As we adapt, we’re learning that the traditional ways of doing things are no longer working for many people.

Thousands of Illinois residents are learning that a typical, rigid 9-5 job doesn’t fit their needs and are using new ways to supplement their income to get through these hard times.

Independent app-based work has been a gem discovered by tons of people around our state. It’s been a lifeline for many who need a flexible way to work and earn income.

But some people are pushing their agenda to force independent workers for Uber, Lyft, DoorDash, Postmates, Instacart and the like to be recategorized as employees, limiting the flexible access to the income these folks need — especially right now.

But here’s the deal: they are not listening to the voices of actual drivers who seek these jobs out precisely because of the independence and flexibility they offer as independent contractors. We should be talking about how to build on this innovation with benefits for independent workers, not turning back the clock. We need to listen to the drivers, particularly the voice of drivers of color who would be most impacted by this coerced shift. The majority of independent workers are people of color. Overlooking their voices is the opposite of the kind of racial equity lens we need on policy issues like this.

Last year, California politicians tried to force recategorization on them, but drivers came together to soundly defeat the measure by a margin of 58 percent to 42 percent.

The internet has completely opened up the job market for everyone. Now, people— parents, teachers, students, retirees, and more—can work to meet their family’s needs, make extra money between jobs, or bring in supplemental income to set aside for a rainy day.

Independent workers cherish this newfound freedom. Drivers nationally want to remain independent by a margin of 4-to-1, according to an independent poll from the Rideshare Guy.  Beyond that, 90 percent said being an independent contractor is a “good arrangement” for them in their lifestyle.

Additionally, residents of the South and West sides are among the biggest users of ridesharing. If companies are forced to operate under these arbitrary, constricting rules, they will need to put drivers on shifts where demand is highest.
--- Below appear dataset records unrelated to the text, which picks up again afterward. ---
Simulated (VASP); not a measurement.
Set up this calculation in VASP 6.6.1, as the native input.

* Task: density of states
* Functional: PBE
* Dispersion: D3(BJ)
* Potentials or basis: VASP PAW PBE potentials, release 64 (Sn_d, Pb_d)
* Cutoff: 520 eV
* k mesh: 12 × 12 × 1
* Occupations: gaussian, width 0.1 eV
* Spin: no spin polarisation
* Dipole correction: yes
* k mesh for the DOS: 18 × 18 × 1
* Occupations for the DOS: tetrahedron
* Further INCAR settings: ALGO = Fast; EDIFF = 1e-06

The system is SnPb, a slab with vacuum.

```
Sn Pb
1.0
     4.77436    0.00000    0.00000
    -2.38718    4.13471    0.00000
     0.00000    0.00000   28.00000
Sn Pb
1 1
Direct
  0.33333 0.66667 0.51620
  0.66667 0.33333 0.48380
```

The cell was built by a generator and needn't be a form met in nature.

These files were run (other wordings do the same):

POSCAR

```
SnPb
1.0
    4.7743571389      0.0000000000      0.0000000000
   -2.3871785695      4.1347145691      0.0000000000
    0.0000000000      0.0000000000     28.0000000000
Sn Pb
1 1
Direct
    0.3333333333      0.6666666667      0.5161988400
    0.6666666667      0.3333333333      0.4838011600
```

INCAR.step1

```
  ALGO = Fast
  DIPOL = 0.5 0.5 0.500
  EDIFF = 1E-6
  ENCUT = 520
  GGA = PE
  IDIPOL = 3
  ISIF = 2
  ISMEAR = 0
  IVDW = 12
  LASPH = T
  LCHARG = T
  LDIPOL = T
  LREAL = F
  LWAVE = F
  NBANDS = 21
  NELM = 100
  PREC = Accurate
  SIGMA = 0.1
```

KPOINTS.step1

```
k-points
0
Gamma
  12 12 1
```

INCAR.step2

That could lead to the same old story that we’ve seen so many times: downtown and North Side neighborhoods will get better service at the expense of the South and West sides.

Here’s the bottom line: the world has changed dramatically — and our economy with it.

So let’s think this through. Let’s be mindful of who we’re centering in this conversation and the real impact it would have.

Let’s talk about how to preserve independence and flexibility while finding ways to create new benefits.

In the end, it’s clear that times are hard enough today, and we’re all scrambling to get through until some sense of normalcy returns. The last thing we need is overly strict rules that would make life even harder.